- The paper introduces Octopus, a novel design for CXL memory pooling that uses asymmetric topologies and small Multi-Headed Devices (MHDs) to connect more hosts at lower cost per host.
- The design classifies asymmetric topologies (Regular, Dense, Sparse) and shows that configurations can connect up to three times as many hosts with a 17% reduction in cost per host compared to existing symmetric designs.
- Practical considerations include software-based memory interleaving at page granularity to manage bandwidth and dynamic memory allocation strategies tailored for different use cases like resource pooling and communication queues.
The paper introduces "Octopus," a cost-effective design for Compute Express Link (CXL) memory pools, addressing the limitations of existing proposals that rely on expensive CXL switches or large multi-headed devices (MHDs). The central concept involves asymmetric CXL topologies, where hosts connect to distinct sets of small CXL devices, facilitating memory pooling and sharing across multiple hosts. This approach leverages readily available hardware and demonstrates a trade-off between CXL pod size and cost per host. The authors assert that Octopus enhances the Pareto frontier compared to existing policies, potentially connecting three times as many hosts with a 17% reduction in cost per host.
The paper highlights the significance of CXL as an interconnect standard that enables memory disaggregation in data centers. CXL provides memory semantics with bandwidth scaling comparable to PCIe but with lower latency. The adoption of CXL by CPU vendors, device manufacturers, and data center operators underscores its importance. While CXL allows multiple hosts to access a shared memory pool, the standard lacks specific guidelines for constructing such a pool.
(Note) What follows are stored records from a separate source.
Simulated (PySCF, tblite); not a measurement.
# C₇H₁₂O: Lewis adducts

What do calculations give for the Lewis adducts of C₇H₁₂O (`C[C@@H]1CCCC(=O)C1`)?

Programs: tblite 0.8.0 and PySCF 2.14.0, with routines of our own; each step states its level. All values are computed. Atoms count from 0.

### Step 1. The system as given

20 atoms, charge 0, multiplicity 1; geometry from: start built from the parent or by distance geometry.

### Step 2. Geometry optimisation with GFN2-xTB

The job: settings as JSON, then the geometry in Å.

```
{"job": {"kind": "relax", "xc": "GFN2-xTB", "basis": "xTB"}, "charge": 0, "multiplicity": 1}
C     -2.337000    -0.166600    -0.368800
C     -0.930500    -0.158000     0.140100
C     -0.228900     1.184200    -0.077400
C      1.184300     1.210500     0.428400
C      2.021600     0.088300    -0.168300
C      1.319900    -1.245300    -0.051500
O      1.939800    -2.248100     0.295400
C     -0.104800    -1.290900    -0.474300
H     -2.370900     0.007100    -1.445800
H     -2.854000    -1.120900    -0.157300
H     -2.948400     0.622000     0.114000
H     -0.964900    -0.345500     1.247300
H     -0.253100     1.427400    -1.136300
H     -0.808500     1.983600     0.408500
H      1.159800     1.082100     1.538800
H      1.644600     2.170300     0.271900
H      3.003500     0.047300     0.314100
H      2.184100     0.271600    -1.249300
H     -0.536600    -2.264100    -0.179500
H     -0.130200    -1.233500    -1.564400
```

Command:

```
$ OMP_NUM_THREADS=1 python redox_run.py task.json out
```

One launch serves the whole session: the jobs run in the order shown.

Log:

The paper uses the term CXL pool to describe a specific CXL pooling device. A server may be connected to multiple CXL pools. The authors use the term CXL pod to refer to a set of servers that are connected to overlapping sets of CXL servers and can share CXL memory resources. The paper aims to maximize CXL pod size (number of hosts) while minimizing the price per host, primarily influenced by the choice of CXP pooling devices.
The paper reviews CXL concepts, controller designs, and topologies, emphasizing the CXL.mem protocol where CPUs forward load/store instructions to an external CXL memory controller (EMC). EMCs connect to CPUs via CXL ports with physical PCIe pins and cables, with cable length limitations due to signal integrity. An EMC typically supports multiple DRAM channels (DDR4 or DDR5). CPUs often have multiple CXL ports and interleave data across multiple EMCs at a 256B granularity.
MHDs, featuring multiple CXL ports, enable multiple CPUs to access the same memory. The paper presents a Microsoft MHD with two x8 CXL ports as an example. Besides EMCs and MHDs, CXL switches offer multiple CXL ports and facilitate packet forwarding.
The paper analyzes feasible MHD designs and estimates die area as a proxy for cost. Estimates are based on a 5nm MHD die area model by ARM and the 6nm design of the AMD Zen4 IO Die. MHDs with varying numbers of CXL ports and DDR5 channels (XSmall, Small, Large, XLarge) are compared. The die area estimates for XSmall, Small, Large, and XLarge MHDs are 30, 69, and 181 mm2, respectively. The increase in area is due to the large number of IO pads required for the CXL and DDR5 ports.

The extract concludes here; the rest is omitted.